Thus, we continue the practice started in earlier numbers, when we presented Steven Hall’s watercolors, and after that Richard Meier’s drawings.
An interesting feature of Botta’s sketches is big similarity of the conceptual drawings with the accomplished works, which proves his great imaginative ability. Sketches are dominated by form of the design, but on the sketches is clearly discerned an extraordinary sense of texture that the objects will later get through the project.
We selected the most interesting sketches without referring to the period in which they were made.
LEEUM – SAMSUNG MUSEUM OF ART IN SEOUL, KOREA 1995-2004
The merlons on top of the building set on the higher part of the hill stamp an archaic silhouette on the skyline. Alongside, a truncated-cone volume, solidly rooted to the ground, enhances the images of a new spatiality dug out of the bowels of the hill. In this volume clad in strips of bricks, the daylight penetrates and plays on the surfaces, highlighting the spiral circulation system leading to the various exhibition levels. Thanks to this luminous funnel, the exhibition itinerary is always connected to the large access space at the lowest level of the building.
The architectural languages in the handling of the surfaces of the two volumes are complementary with a staggered alternation of horizontal bands, originally thought in a clad of concrete and stone, changed in the final design into a brick cladding, though maintaining the intentioned effect of bands , slightly different for each volume.
WELLNESS CENTRE “BERGOASE”, AROSA, SWITZERLAND 2003-2006
Arosa offers an extraordinary geographic configuration of natural basin surrounded by mountains. The site for the new structure Berg Oase is characterized, next to the great hotel, as free space and park at the foot of the rear mountain. We imagined to build without building, to assert the presence of the new through the emergent parts (artificial trees as metaphor of the nature) and to leave interred the great volume with the functional program. The cover of the hypogeal spaces becomes a stage marked by geometric vegetal presences that rouse the visitor curiosity. This particular context therefore suggested us an intriguing solution, of visual impact and, above all, of great respect for the surrounding village.

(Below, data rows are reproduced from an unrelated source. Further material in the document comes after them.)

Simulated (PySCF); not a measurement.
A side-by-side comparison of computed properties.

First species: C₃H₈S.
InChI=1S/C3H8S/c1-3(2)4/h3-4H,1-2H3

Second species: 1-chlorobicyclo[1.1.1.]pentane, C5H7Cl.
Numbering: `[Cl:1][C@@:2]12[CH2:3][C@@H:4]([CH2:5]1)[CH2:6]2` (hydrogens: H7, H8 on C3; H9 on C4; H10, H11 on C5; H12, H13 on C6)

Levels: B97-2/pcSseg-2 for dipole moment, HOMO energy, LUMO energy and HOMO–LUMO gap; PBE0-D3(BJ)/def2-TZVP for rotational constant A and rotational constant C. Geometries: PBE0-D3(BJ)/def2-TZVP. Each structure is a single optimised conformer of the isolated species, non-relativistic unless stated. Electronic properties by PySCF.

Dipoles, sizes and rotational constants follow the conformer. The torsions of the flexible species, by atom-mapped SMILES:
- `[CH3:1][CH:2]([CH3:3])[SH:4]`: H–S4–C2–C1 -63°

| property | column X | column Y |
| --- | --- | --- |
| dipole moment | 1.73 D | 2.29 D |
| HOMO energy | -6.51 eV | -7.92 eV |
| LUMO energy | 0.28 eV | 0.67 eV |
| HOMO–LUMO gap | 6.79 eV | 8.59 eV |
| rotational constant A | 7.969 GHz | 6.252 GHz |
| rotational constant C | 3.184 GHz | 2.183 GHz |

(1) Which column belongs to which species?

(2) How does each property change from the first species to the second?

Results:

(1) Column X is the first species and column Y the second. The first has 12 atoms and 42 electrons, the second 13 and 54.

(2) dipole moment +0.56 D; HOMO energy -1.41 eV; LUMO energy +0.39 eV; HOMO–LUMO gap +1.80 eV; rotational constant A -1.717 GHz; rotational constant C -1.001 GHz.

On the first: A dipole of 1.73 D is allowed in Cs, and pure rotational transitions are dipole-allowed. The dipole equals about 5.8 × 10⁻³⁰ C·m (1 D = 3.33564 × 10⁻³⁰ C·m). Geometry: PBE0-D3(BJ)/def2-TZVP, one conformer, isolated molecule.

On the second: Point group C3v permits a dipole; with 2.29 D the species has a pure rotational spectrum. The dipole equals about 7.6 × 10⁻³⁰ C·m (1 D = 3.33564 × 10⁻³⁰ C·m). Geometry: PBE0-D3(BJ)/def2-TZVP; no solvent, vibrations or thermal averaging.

The new building, beyond the “unbuilt space” of the “leaves”, resolves the relationship with the existing hotel and the ground through a great wall in natural stone.
CHURCH OF “SAN GIOVANNI BATTISTA”, MOGNO, VALLE MAGGIA, SWITZERLAND 1986/92-1998
The approach to this project was therefore somewhat unusual and was the fruit of a meditation upon the relationship between the building, as an expression of man’s daily labour and his very presence on the land, and the boundless power of nature. The subtle play between the massiveness of the stone wall and the lightness of the glass roof is a testimony to the survival of the building, which is designed as a bulwark for the village, in defiance of the mountain. The thick lower mass of the stone wall reflects the nature of the construction as a whole, and is skillfully lightened by the gradual tapering of the courses towards the top.
TCS TATA CONSULTANCY OFFICES, HYDERABAD, INDIA 1999-2003
This project is located in a district in the city of Hyderabad where the new technological hub known as “High Tech City” – India’s version of Silicon Valley – has burgeoned ever since the Nineties. Before the area was overrun by the haphazard constructions of new software production centres, pristine natural plains were the keynote of this landscape. The underlying intention of the design for the TCS Offices is to present a monolithic element hollowed out on the inside and open towards the city. The interaction between the two the landscape and the construction is resolved in this work through the complicity of the various parts, in which each one discovers its raison d’être in its rapport with the others.
CHAPEL “SANTA MARIA DEGLI ANGELI”, MOUNT TAMARO, SWITZERLAND 1990-1996
The building ‘detaches’ itself, as it were, from the mountain, to form a new horizon, the starting point of an ideal viaduct. The passageway begins at the natural slope of the mountain, and offers two paths: one, open air, leading out to a belvedere that looks out across the valley, and another leading down inside the walls towards the church entrance beneath. The roof of the chapel is formed by the amphitheatre-type steps, turned back towards the mountain, thereby negating the very idea of a roof and transforming the architectonic gesture into a continuous passageway that offers new mountain views.
MOMA—MUSEUM OF MODERN ART, SAN FRANCISCO, USA 1989-1995
Dropping the museum into a space already containing three very tall buildings led to the design of a project that is formally pecular. It stands out because of the power of the image yet defies comparison with its immediate environment. Point zero found the architect and the clients setting three clear aims: natural lighting, in the first place, must predominate in spite of the unfavourable façade-surface relation. To satisfy this need, the idea came about of a skylight system that would figure in almost every exhibition room. The result would be diffuse natural light, the ideal setting for works of art. Aim two: the façades needed to be homogeneous and still stimulate visitors to go in and walk around the incredible installations.
Final objective: a unifying interior image will be generated to harmonize the different parts of the museum: to carry this out, they restricted the array of materials that go into the final figuration of facings.
SAN CARLINO, LAKESHORE LUGANO, SWITZERLAND 1999-2003
The wooden model has been realized in occasion of the exhibition at the Museo cantonale d’arte in Lugano, to mark the 400 year anniversary of Francesco Borromini. Standing almost 33 meters high and made up of 35,000 planks each 4.5cm thick, mounted modularly with a “separation” of 1 cm, the large
wooden model of San Carlino is held together with steel cables, in turn fixed to a steel frame weighing 90 tones. This life-size cross-section view of the church sits on a 22-meter-square platform just a few meters from the shore, at the end of the lake promenade and at the entrance to the Parco Ciani.